A San Francisco civic group is seeking support for an ambitious, 50-year plan, called the Resilient City Initiative, that could help minimize loss and speed recovery after the “Big One.” The initiative can serve as a model for disaster preparedness and recovery for all earthquake-prone communities, say sources.

A pre-quake retrofit might have limited damage and allowed a repair rather than a razing.
Photo: USGS
A pre-quake retrofit might have limited damage and allowed a repair rather than a razing.

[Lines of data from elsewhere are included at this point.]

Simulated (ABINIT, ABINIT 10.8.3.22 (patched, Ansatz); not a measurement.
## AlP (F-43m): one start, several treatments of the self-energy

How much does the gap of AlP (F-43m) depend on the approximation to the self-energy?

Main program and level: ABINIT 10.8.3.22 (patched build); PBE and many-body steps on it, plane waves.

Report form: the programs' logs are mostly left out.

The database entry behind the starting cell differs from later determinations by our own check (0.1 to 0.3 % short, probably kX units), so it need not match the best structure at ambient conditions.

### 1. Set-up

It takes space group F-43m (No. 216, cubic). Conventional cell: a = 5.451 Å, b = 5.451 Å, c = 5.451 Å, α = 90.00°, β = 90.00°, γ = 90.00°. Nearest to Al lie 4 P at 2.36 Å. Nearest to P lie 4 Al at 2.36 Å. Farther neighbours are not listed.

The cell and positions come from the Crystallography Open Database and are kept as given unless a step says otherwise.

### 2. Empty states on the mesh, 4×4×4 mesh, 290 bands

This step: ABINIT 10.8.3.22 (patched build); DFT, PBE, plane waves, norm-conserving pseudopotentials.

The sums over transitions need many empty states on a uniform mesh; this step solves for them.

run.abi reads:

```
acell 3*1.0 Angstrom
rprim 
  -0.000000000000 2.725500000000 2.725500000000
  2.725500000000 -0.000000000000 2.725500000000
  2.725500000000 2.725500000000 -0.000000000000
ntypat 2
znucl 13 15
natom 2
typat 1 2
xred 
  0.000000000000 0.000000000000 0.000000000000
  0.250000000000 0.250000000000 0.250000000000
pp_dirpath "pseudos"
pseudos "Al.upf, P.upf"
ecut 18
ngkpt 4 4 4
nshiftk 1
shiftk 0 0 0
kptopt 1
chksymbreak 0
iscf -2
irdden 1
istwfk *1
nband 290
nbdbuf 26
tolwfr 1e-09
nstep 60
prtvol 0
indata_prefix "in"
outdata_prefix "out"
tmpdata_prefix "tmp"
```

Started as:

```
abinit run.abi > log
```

While developed for San Francisco, the resilient-city concept of the nonprofit San Francisco Planning and Urban Research (SPUR) Association has “application anywhere a city is trying to deal with natural hazards,” said Chris Poland, chairman and CEO of Degenkolb Engineers, San Francisco, at the Loma Prieta Earthquake Commemorative Symposium, held on Oct. 17 in San Francisco on the quake’s 20th anniversary. At the meeting, Poland, a SPUR board member and a co-author of its Resilient City report, called on engineers to get involved with the fledgling initiative. It provides “a very realistic and fresh perspective on what we need to do and what can be done,” said Poland.

SPUR’s report defines a resilient city as having an ability to govern itself after a disaster. Resilient communities “adhere to building standards that allow the power, water and communication networks to begin operating again shortly after a disaster and that allow people to stay in their homes, travel where they need to be and resume a fairly normal living routine within weeks. [Resilient cities] are able to return to a ‘new’ normal within a few years,” says the report.

Initiative has “application anywhere a city is trying to deal with natural hazards.”
— Chris Poland, Degenkolb Engineers

SPUR has laid out performance goals for a disaster-resilient city, including defining performance measures and vulnerability by occupancy and building type. One big idea is to convince building owners and developers to go beyond current minimum-code requirements for life safety. Under the current system, buildings typically do not collapse completely, but they may be damaged beyond repair.

“We are not recommending that all facilities be upgraded without regard to cost,” said Poland. “Rather, our intent is to require only those improvements needed to assure a quick recovery—or the level of resilience desired for each stage of recovery,” he added.

In general, the structural engineer’s role in seismic design is moving away from predicting damage and toward risk management and what the level of damage means to different stakeholders, said David Bonowitz, a local structural engineer. Damage is measured three ways: safety (deaths), economic impact (dollars) and continuity (down time), he added.

Bonowitz said most seismic retrofits are done to limit the economic impact of an event. It costs $3 to $12 per sq ft to retrofit a building, which is about 20 times less than replacement, said Lindsey Maclise, an engineer with Forell/Elsesser Engineers Inc., San Francisco, at the Third International Conference on Advances in Experimental Structural Engineering, organized by the Pacific Earthquake Engineering Research (PEER) Center.

Retrofits, especially for vulnerable buildings with unreinforced masonry or stilts to provide first-level parking, also are viewed as a sustainable way to limit the amount of material going to landfills after a quake, agreed speakers at PEER’s Oct. 15-16 event, also in San Francisco.